5. The audio signal coding apparatus of claim 1, wherein a length of the first time interval is less than that of the second time interval when the third transformation unit performs the transformation on the first audio signal, and a length of the second time interval is less than that of the first time interval when the third transformation unit performs the transformation on the second audio signal.

6. The audio signal coding apparatus of claim 1, further comprising:

a time interval division unit to divide the first time interval into a first time domain and a second time domain, wherein

the first transformation unit performs the transformation excluding the first audio signal of the second time domain, and the third transformation unit performs the transformation, being different from the transformation of the first transformation unit, excluding the first audio signal of the first time domain.

7. The audio signal coding apparatus of claim 6, wherein the time interval division unit divides the audio signal of the first time domain and the audio signal of the second time domain using a rectangular time window.

8. The audio signal coding apparatus of claim 1, wherein the respective transformation units perform the frequency domain transformation using a Modulated Lapped Transformation (MLT) scheme.

9. The audio signal coding apparatus of claim 1, wherein the respective transformation units perform a down-sampling on the respective transformation signals to perform the time domain transformation.

10. The audio signal coding apparatus of claim 1, wherein the respective transformation units perform a Frequency Varying Modulated Lapped Transformation (FV-MLT) to perform the time domain transformation.

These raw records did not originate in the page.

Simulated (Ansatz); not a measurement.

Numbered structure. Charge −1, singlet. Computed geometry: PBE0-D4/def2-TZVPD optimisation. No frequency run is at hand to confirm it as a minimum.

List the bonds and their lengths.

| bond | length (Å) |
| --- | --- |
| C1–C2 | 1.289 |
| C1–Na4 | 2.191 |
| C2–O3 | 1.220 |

11. An audio signal decoding apparatus, comprising:

a first inverse transformation unit to perform any one inverse transformation of a time domain inverse transformation and a frequency domain inverse transformation with respect to a first transformation signal of a first time interval on which a time domain transformation or a frequency domain transformation is performed;

a second inverse transformation unit to perform the other inverse transformation with respect to a second transformation signal of a second time interval subsequent to the first time interval, the second time interval being adjacent to the first time interval, to generate a second inverse transformation signal, the other inverse transformation being different from the inverse transformation performed by the first inverse transformation;

a third inverse transformation unit to perform any one of the time domain inverse transformation and the frequency domain inverse transformation, with respect to either the first transformation signal or the second transformation signal based on respective inverse transformation schemes of the first inverse transformation unit and the second inverse transformation unit, to generate a third inverse transformation signal; and

a signal restoration unit to reconstruct an audio signal of the first time interval based on the first inverse transformation signal and the third inverse transformation signal, or to reconstruct an audio signal of the second time interval based on the second inverse transformation signal and the third inverse transformation signal.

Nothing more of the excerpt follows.